(MURFREESBORO, Ark.)-The diamond is the traditional birthstone for those who were born in the month of April. How perfect that Andrea Murphy of Gentry, Arkansas, found a 2.10-carat brown diamond yesterday while she and her family visited the Crater of Diamonds State Park this week to celebrate her birthday. According to Park Interpreter Margi Jenks, "Andrea and eight of her family members gathered together at the Crater of Diamonds to celebrate a milestone, her 30th birthday. Her mother, Karen, came up with the idea to visit Arkansas's diamond site and celebrate the occasion here since the diamond is Andrea's birthstone." Jenks said, "The square, iced tea brown diamond was a surface find after Andrea had been here for about two hours. At first Andrea thought her find was either a diamond, or some kind of toy. After the park staff verified and registered her diamond, Andrea decided that the best name for it would be the Andrea Birthday Diamond."
The diamond is the 144th diamond found this year by a park visitor, and it is the sixth diamond since January 1st weighing over one carat. The colors of diamonds found at the park are white, brown, and yellow, in that order. "Because of their dark color, brown diamonds are the most difficult to find. However, this is the second large brown diamond found at the park in the last two weeks. A beautiful 1.61-carat brown diamond was found by a park visitor from St. Louis, Missouri, on March 28," said Jenks.
"The Crater of Diamonds State Park is very much a family place. Multi-generational families, like Andrea's relatives, often enjoy the park together. The park staff is thrilled that this family get-together resulted in just what they'd hoped for-a diamond to celebrate Andrea's birthday." She noted that the conditions were perfect at the park yesterday for a diamond to be found on the surface of the diamond search area. "The park received a number of washing rainstorms in March, and then yesterday was a beautiful, sunny day. A good hard rain will wash dirt away that may be covering the diamonds. So, when diamonds are on the surface of the field, they sparkle, and can be seen easily."
The diamond was found in the East Drain area of the field, a 37 ½-acre plowed field that is the eroded surface of the eighth largest diamond-bearing deposit in the world in surface area. It is the world's only diamond-producing site open to the public. On average, two diamonds are found each day at the park. The park's policy is finder-keepers. What park visitors find is theirs to keep. The park staff provides free identification and registration of diamonds. Park interpretive programs and exhibits explain the site's geology and history and offer tips on recognizing diamonds in the rough.
Other semi-precious gems and minerals found in the park's search area include amethyst, garnet, peridot, jasper, agate, calcite, barite, and quartz. Over 40 different rocks and minerals are unearthed at the Crater making it a rock hound's delight.

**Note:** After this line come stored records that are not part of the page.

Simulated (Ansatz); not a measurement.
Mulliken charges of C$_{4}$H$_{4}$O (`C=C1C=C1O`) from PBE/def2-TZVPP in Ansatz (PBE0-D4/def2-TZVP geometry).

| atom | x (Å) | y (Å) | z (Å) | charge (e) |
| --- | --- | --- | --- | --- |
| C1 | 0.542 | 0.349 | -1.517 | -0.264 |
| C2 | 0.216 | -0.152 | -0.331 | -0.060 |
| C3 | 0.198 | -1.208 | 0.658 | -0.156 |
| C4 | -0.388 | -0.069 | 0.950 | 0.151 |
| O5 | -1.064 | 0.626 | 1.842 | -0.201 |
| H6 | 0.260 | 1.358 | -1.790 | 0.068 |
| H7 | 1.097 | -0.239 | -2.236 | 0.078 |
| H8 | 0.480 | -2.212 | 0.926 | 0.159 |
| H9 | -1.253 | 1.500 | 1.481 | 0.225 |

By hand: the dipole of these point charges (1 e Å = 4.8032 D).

In total, over 75,000 diamonds have been unearthed at Arkansas's diamond site since the first diamonds found in 1906 by John Huddleston, the farmer who at that time owned the land, long before the site became an Arkansas state park. The largest diamond ever discovered in the United States was unearthed here in 1924 during an early mining operation. Named the Uncle Sam, this white diamond with a pink cast weighed 40.23 carats. Other large notable finds from the Crater include the Star of Murfreesboro (34.25 carats) and the Star of Arkansas (15.33 carats).
The largest diamond ever discovered in the United States was unearthed here in 1924 during an early, privately run mining operation. Named the Uncle Sam, that white diamond with a pink cast weighed 40.23 carats. Other notable finds from before the site became a state park include the Star of Murfreesboro (34.25 carats) and the Star of Arkansas (15.33 carats).
Another notable diamond from the Crater of Diamonds that has received much national attention is the 1.09-carat D-flawless Strawn-Wagner Diamond. Discovered in 1990 by Shirley Strawn of nearby Murfreesboro, this white gem weighed 3.03 carats in the rough before being cut to perfection in 1997 by the renowned diamond firm Lazare Kaplan International of New York. The gem is the most perfect diamond ever certified in the laboratory of the American Gem Society. It is on display in a special exhibit in the Crater of Diamonds State Park visitor center.
Another gem from the Crater is the flawless 4.25-carat Kahn Canary diamond that was discovered at the park in 1977. This uncut, triangular-shape gem has been on exhibit at many cities around the U.S. and overseas. It was featured in an illustrious jewelry exhibition in Antwerp, Belgium in 1997 that included precious stones from throughout the world including the Kremlin collection, the Vatican, Cartier and Christies. And, in late 1997, the Kahn Canary was featured in another prestigious exhibition at the American Museum of Natural History in New York entitled "The Nature of Diamonds." Former First Lady Hillary Clinton borrowed the Kahn Canary from its owner, Stan Kahn of Pine Bluff, Arkansas, and wore it in a special, Arkansas-inspired ring setting designed by Henry Dunay of New York. Mrs. Clinton chose to wear the gem as a special way to represent Arkansas's diamond site at the galas celebrating both of Bill Clinton's presidential inaugurals.
Crater of Diamonds State Park is located on Ark. 301 at Murfreesboro. It is one of the 52 state parks administered by the State Parks Division of the Arkansas Department of Parks and Tourism.
For more information, contact: Margi Jenks, park interpreter, Crater of Diamonds State Park, 209 State Park Road, Murfreesboro, AR 71958. Phone: 870-285-3113. Email: firstname.lastname@example.org. Or visit craterofdiamondsstatepark.com.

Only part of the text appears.